Curry even suggested
in 1987 they send a pedophile priest to "a lawyer who is also a psychiatrist" to
put the priest's "reports under the protection of privilege," the Times
reported.
In another 1987 case, Curry cautioned Mahony against returning
a child abuser to the Los Angeles parishes where he molested
children.
"There are numerous - maybe twenty - adolescents and young
adults that (the priest) was involved with in a first degree felony manner,"
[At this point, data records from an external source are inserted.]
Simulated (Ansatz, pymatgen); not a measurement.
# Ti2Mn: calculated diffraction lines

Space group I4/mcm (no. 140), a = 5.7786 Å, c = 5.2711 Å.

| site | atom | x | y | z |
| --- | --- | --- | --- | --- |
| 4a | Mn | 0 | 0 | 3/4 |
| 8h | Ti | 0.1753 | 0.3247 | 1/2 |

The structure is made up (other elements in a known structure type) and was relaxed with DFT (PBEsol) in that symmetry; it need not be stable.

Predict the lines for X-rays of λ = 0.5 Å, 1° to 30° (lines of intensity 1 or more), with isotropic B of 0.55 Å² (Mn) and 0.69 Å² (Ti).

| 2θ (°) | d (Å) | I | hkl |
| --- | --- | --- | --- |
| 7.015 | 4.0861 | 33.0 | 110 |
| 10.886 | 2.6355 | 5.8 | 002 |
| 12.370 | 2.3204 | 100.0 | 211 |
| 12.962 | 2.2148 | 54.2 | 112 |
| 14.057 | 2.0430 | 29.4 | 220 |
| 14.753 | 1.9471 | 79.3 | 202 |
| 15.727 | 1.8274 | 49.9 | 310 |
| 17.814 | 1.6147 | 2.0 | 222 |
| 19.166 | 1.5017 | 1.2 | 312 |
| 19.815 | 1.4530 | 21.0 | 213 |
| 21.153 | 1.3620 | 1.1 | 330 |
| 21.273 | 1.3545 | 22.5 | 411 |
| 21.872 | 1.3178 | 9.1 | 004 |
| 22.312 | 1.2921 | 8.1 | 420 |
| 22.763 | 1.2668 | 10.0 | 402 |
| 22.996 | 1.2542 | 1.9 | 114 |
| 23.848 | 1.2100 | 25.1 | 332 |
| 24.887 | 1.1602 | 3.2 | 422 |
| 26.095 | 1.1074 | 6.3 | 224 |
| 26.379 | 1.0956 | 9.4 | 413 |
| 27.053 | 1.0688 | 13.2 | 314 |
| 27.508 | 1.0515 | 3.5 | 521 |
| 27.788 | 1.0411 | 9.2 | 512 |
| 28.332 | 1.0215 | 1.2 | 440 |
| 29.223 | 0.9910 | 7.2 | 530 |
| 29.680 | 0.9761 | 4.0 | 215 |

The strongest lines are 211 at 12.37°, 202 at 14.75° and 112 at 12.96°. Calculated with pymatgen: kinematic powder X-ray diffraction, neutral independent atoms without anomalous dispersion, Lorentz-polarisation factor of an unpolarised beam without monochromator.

Curry wrote of one accused molester. "The possibility of one of these seeing him
is simply too great."
In a statement posted on the newspaper's website,
Mahony offered an apology to all the young victims.
Mahony also said that
after 1987, as he and other Church officials began to comprehend how damaging
sexual abuse was to the child victims, the diocese began to take more aggressive
steps to investigate the accused priests and prevent further molestations.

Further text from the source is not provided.